What are the most important elements of good writing?
I think the most important thing is to write from the heart. Obviously, there is room in our world for all kinds of different stories, as the wonderful proliferation of genres on offer shows. So there is scope for people to write what they really believe in. Any type of writing will have its fans and those who aren’t so keen but I believe that heartfelt writing always finds its true audience. Obviously good language is important too and, further to that, language that suits the type of book it is. Language provides the framework for all the ideas contained in a book; it’s the access point for readers. And of course, good strong characters are important to bring a book to life and make readers care. There are many different reasons why we keep turning pages: it might be a breathless, clever plot, a character we’re rooting for, stunning language, escapism, humour… but I think a well written book, written from the heart, about a character readers can care about contains the magic three!
Talk about revising and/or suggestions about revising for upcoming writers.
Revising is another reason I always say write what you love. Put simply, it can either be a delight or a nightmare. If you didn’t really love what you wrote in the first place, to go over it again and again is just punishing. If you do love it, it becomes an opportunity to polish and perfect, to spend yet more time in the company of characters that you love. Also, it’s really helpful if you take time out between drafts. On my current schedule I don’t have scope to do this much but I always make sure I have a gap even if it’s just a few days. It gives the mind a chance to relax and the subconscious to process everything I’ve just written. Then, it makes it easier to go back to the manuscript in a different frame of mind. Writing and revising are really two very different processes. Writing is entirely creative and can be very organic for many writers. Revising is where the thinking brain needs to kick in, so you can read what you’ve written and assess what works and what doesn’t, what the manuscript needs more of and less of etc.
What is one additional piece of advice about writing or publishing you would like to pass on to readers and writers?

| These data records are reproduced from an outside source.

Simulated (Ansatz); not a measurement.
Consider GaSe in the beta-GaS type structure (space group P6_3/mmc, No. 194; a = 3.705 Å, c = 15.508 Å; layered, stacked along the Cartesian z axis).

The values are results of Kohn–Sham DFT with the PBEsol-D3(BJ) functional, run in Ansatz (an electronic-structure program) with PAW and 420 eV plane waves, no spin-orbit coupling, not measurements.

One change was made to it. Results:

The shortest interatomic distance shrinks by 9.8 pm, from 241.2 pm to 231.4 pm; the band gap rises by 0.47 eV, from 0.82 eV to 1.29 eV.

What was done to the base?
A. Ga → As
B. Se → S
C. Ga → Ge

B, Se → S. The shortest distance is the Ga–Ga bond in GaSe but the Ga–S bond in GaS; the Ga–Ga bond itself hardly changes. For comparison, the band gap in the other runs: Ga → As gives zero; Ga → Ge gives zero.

Again, it’s been said before but to writers I would say, never give up; persevere! We receive so many messages about how publishing is a difficult industry to crack. Well it is, that’s true, but difficult is not impossible. There are, as I said earlier, so many great books out there, in all sorts of different styles. And thank heaven for that! They make life so much richer and more magical than it would be without them. Someone’s got to write them! So why not you? And to readers, I would say, you (we!) are the other half of that magical process. Not much point writing something no-one’s going to read. So please know how much writers appreciate you choosing their book and absorbing their words and responding to them. That’s what it’s all for. Thank you!
Anything else you would like readers to know about you and/or your book?
I really appreciate you reading Amy Snow and taking a chance on a new author. I’ve wanted to write all my life, since I wrote my first poem at the age of three! For me it’s a joyous, wonderful process and I hope that somehow comes across on the pages and I hope you’ve enjoyed. Being a published author is my greatest dream come true so thank you for being part of that.